Artemis II astronauts surprise 5-year-old fan at CBS town hall
A 5-year-old Space View Park fan got a signed spacesuit as Artemis II astronauts turned a CBS town hall into a pitch for the next generation.

Jack Wineski, a 5-year-old from Tucker, Georgia, got a front-row lesson in the power NASA is trying to build around Artemis II. The boy, who watched the April 1 launch from Space View Park in Titusville, Florida, with his parents and sister, was surprised by the four astronauts during a CBS News town hall and received a new spacesuit signed by the crew.
The moment folded childhood wonder into a larger public-relations mission. During the CBS Mornings segment, co-host Gayle King asked the crew true-or-false questions about space life, including whether astronauts burp in space and whether people grow taller there. The easy humor helped turn a 10-day lunar test flight into something closer to a national showcase, aimed not only at explaining the mission but at keeping the public invested in what comes next.
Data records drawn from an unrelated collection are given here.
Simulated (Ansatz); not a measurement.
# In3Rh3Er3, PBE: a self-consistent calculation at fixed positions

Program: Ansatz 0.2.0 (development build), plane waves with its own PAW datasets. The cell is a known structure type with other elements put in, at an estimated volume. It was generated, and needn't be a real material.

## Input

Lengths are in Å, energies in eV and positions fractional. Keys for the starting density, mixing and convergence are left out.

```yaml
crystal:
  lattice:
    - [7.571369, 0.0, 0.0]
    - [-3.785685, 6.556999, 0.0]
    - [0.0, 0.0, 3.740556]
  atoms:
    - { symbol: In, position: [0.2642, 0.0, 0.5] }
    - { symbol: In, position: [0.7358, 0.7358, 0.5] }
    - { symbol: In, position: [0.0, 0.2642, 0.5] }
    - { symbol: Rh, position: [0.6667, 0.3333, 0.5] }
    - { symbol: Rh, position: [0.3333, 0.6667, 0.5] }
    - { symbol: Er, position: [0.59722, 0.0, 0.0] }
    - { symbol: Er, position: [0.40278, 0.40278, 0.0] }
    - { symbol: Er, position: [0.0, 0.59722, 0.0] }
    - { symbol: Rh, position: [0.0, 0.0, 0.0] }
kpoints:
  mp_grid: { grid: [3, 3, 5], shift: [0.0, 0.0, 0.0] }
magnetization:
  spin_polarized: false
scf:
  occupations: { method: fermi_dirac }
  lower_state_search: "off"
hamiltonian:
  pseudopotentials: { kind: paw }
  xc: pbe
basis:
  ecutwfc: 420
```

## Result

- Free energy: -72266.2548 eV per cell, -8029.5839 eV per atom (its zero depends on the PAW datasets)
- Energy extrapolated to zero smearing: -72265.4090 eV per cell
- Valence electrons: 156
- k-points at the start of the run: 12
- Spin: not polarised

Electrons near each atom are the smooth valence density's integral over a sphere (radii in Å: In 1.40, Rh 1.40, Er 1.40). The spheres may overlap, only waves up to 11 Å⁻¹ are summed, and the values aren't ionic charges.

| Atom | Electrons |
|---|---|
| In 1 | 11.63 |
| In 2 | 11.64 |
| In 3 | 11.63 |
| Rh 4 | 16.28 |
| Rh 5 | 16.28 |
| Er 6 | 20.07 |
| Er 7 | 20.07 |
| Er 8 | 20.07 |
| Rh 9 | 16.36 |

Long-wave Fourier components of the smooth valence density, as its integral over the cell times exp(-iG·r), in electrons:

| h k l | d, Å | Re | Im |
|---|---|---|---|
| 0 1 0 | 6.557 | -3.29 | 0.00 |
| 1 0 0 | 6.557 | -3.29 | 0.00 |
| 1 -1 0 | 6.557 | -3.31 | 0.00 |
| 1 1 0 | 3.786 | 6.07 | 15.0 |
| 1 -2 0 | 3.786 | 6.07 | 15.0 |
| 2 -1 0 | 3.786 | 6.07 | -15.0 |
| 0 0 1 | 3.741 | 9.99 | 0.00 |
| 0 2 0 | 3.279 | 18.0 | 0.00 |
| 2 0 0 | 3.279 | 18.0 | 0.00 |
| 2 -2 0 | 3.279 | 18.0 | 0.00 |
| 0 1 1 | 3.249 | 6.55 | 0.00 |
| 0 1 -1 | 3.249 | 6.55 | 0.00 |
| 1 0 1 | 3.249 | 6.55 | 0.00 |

That broader case is central to Artemis II. Reid Wiseman, Victor Glover, Christina Koch and Jeremy Hansen flew NASA’s first crewed mission under the Artemis program and the first crewed lunar flyby in more than 50 years, since Apollo 17 in 1972. Their Orion spacecraft launched from Kennedy Space Center’s Launch Complex 39B on April 1, then splashed down in the Pacific Ocean off San Diego on April 10 after a nearly 10-day trip that took them 252,756 miles from Earth at their farthest point.

NASA says the flight was designed to test Orion and the Space Launch System before future lunar surface missions and, eventually, Mars exploration. The agency has also framed Artemis as a long-term campaign for human presence around the Moon, with Christina Koch expected to become the first woman to fly to the Moon and Jeremy Hansen set to become the first Canadian to travel beyond low-Earth orbit.
The CBS town hall put that strategy on display in human terms. By pairing technical milestones with a child’s excitement and a signed spacesuit, NASA and its partners signaled that Artemis II is being sold as more than a mission. It is a public-trust project, one built to inspire taxpayers, recruit the next generation of explorers and rebuild broad enthusiasm for human spaceflight.